Big banks blitz SME lending market

John Kavanagh
As small business lending activity has started to recover this year National Australia Bank, Westpac and Commonwealth have taken the lion's share. ANZ has lost share and Suncorp is the only second tier bank to pick up share in the June half.

This is the reading of Australian Prudential Regulation Authority data in the latest JP Morgan Fujitsu small business banking report, published yesterday.

NAB has taken market leadership in the micro-business and SME segments with a 26 per cent share, followed by Westpac with 25 per cent and Commonwealth with 24 per cent. ANZ's share has dropped four percentage points to 15 per cent this year.

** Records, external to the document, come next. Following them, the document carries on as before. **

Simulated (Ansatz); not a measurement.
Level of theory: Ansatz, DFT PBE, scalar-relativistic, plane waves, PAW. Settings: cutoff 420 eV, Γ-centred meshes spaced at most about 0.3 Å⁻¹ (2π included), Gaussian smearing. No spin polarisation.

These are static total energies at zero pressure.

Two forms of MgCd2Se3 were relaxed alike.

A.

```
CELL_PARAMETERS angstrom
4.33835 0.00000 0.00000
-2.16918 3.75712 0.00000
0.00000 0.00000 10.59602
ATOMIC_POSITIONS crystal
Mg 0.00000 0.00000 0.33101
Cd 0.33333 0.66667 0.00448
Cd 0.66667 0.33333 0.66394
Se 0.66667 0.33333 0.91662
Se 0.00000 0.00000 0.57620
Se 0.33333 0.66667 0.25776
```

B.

Some of the small lenders have suffered big setbacks. According to the report, Rural Bank's share of micro and SME lending has fallen from 3.4 per cent in 2007 to 1.5 per cent in 2010.

HSBC and Bendigo & Adelaide Bank have also suffered big falls, while Bank of Queensland, Citibank and ING Direct have been flat.

The report says lenders are now near completion of the re-pricing cycle and half of all SMEs are paying between eight and 10 per cent for secured finance.

According to Fujitsu's SME market profit model, lenders are making a profit on 80 per cent of the SME loans, compared to 70 per cent in the last survey.

While demand from SMEs for finance is picking up it is still weak and lenders remain cautious about extending credit. Borrowers report lower loan to valuation ratios, stricter collateral requirements, higher interest coverage ratios and requirements for more frequent accounting reports.